Business Leasing Manual

Taxation of leases that are not long funding leases: finance lessees: termination adjustments: adjustments needed for tax purposes

Where GAAP has been followed for tax purposes (as should almost always be the case) no adjustments to the lessee’s profits are needed; the accounting treatment is followed for tax purposes. The terminal rebate will be credited in the accounts applying recognised accountancy practice. In the first instance it will be set against any balance of rents not yet relieved (the finance lease asset). If the receipt exceeds this, there will be a credit as a profit on the sale of a fixed (leased) asset. All you have to do is to ensure that this is not excluded from the taxable profit in the tax computation because, in reality, it is a (taxable) refund of rentals that have been allowed as an expense in an earlier period.

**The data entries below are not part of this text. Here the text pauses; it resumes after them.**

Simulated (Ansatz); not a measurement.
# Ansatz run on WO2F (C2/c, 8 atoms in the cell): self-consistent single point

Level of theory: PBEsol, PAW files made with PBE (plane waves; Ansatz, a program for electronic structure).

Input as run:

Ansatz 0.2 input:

Consider the example at BLM15540 in which the lease is terminated early on the first day of the fifth year. The book value of the asset then is £40,000. The sale proceeds are £42,000 of which £400 is absorbed by the lessor’s handling charge. The lessee gets credit for £41,100. This consists of cash received of £29,100 plus credit against outstanding liability of £11,600 and an additional interest charge of £400). The £41,100 is utilised as follows:

  • £40,000 is offset against the rent as yet unrelieved (the two items cancel each other out: the lessee gets no further deduction for rent paid, nor is he taxed on the recovery)
  • £1,100 is the profit on the termination of the lease and disposal of an asset and is credited to the profit and loss. Just as the depreciation charged on leased assets represents a revenue expense (rent) and is not added back, so the rebate represents a revenue receipt and is not excluded from the tax computation.